On Monday, B.C.’s coastal forest industry celebrated signing the Great Bear Rainforest conservation agreement along with the region’s First Nations and environmental groups. But the companies involved don’t have a lot of time to rest on their laurels.
The deal offers the forest licensees certainty around access to an annual harvest of 2.5 million cubic metres of timber for the next 10 years, but to access it they must now craft specific plans that spell out how they will meet 8,000 targets to preserve ecological and cultural objectives across some 143 landscapes within the sprawling 6.4-million-hectare region.
“So there’s a lot of work to be done,” said Rick Jeffery, CEO of the Coast Forest Products Association, and chief negotiator for the industry’s association, the Coast Forest Conservation Initiative.
The deal reduces the region’s timber harvest by about 30 per cent, but Jeffery said the trade-off for industry is confidence.

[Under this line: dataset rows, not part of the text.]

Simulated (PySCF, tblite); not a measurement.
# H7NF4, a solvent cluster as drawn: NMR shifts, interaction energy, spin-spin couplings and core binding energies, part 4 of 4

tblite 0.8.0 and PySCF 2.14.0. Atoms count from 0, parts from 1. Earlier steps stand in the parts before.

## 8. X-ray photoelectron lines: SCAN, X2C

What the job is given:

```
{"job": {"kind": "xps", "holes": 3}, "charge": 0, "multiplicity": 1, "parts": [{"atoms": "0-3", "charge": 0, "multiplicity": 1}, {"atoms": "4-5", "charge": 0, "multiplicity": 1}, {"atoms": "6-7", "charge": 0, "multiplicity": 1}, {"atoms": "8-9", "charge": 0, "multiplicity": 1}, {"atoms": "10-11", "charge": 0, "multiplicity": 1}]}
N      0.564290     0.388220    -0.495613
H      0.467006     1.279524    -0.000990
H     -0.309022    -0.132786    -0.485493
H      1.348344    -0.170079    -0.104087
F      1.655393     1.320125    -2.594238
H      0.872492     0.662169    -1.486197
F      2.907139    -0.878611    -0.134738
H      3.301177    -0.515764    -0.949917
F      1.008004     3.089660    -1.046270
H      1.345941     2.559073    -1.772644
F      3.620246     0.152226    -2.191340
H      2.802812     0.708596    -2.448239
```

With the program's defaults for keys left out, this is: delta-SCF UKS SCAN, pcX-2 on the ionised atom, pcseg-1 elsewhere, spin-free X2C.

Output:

“This gives us clear running rules for how we operate up there,” he said. “It sets out 550,000 hectares of working forest to operate on, and we can operate sustainably on that.”
Five licensees, the companies Interfor, Western Forest Products, Catalyst Paper, and Howe Sound Pulp & Paper, as well as Crown agency B.C. Timber Sales, will be bound by the new process.
It also puts up to 17 per cent of that timber base into the hands of First Nations in the region, Jeffery said, which gives them opportunities to partner with companies on economic development initiatives.
The end result wasn’t universally praised.
Ian McAllister, with the conservation group Pacific Wild, acknowledged the deal’s positive aspects, but said he found it “hard to describe the destruction” of 2.5 million cubic metres per year of coastal forests a conservation success.
However, Jeffery said the work will start with the province enacting legislation and orders to give the agreement force.
Then those licensees will have up to four months to revise their forest stewardship plans — the documents that companies are required to produce to set out how they will comply with their legal obligations — to include the objectives under the Great Bear Rainforest agreement.
After that, Jeffery said, the companies’ foresters will have to draw up the more detailed plans, which are being called strategic land reserve designs, that abide by the principals of ecosystem-based land management.
The deal allows logging on 15 per cent of the Great Bear Rainforest’s land base, Jeffery said, but the SLRD plans will have to describe in detail how they will meet targets to preserve ecological values such as habitat preservation, wildlife conservation, protection for species at risk and cultural values within each landscape unit.
“(That) is literally drawing lines on the map saying here’s where we are not operating in order to meet targets,” Jeffery said.
Landscape units are geographical features such as river watersheds or valleys defined by heights of land within the mountainous central-coast region. And with potentially several licensees operating in one landscape unit, Jeffrey said drawing up the SLRD plans will involve a high degree of cooperation.“You’ve got to have and SLRD in at least draft form before you can be applying for cutting permits,” Jeffery said, although pre-existing permits will be grandfathered into the deal so there will be continuity of operations while the licensees bring their operations into compliance.
The process of drawing up those plans will likely take a couple of years to complete, Jeffery added, as licensees bring operations into compliance with the new legislation.
The Great Bear Rainforest agreement officially ends 20 years of conflict over logging in a region that contains one quarter of the world’s remaining intact temperate rainforest.
The Coast Forest Conservation Initiative, since about 2000, has worked with the conservation groups ForestEthics Solutions, Greenpeace and the Sierra club to hammer out recommendations they forwarded to government and First Nations to formally negotiate how to balance ecological values of the region against timber and economic values for forestry dependent communities.
The prize, Jeffery said, is an agreement that preserves 85 per cent of the region’s forests, but also confirms the industry’s access to a working forest.
The region produces mainly hemlock, fir and cedar timber, Jeffery said, including hemlock suitable to make high-value dimensional timbers for the Japanese post-and-beam home construction market and appearance-grade cedar products.
It is also a living agreement, Jeffery said. Licensees have annual reporting requirements and there is a five-year check and then 10-year review built in to measure progress and make revisions.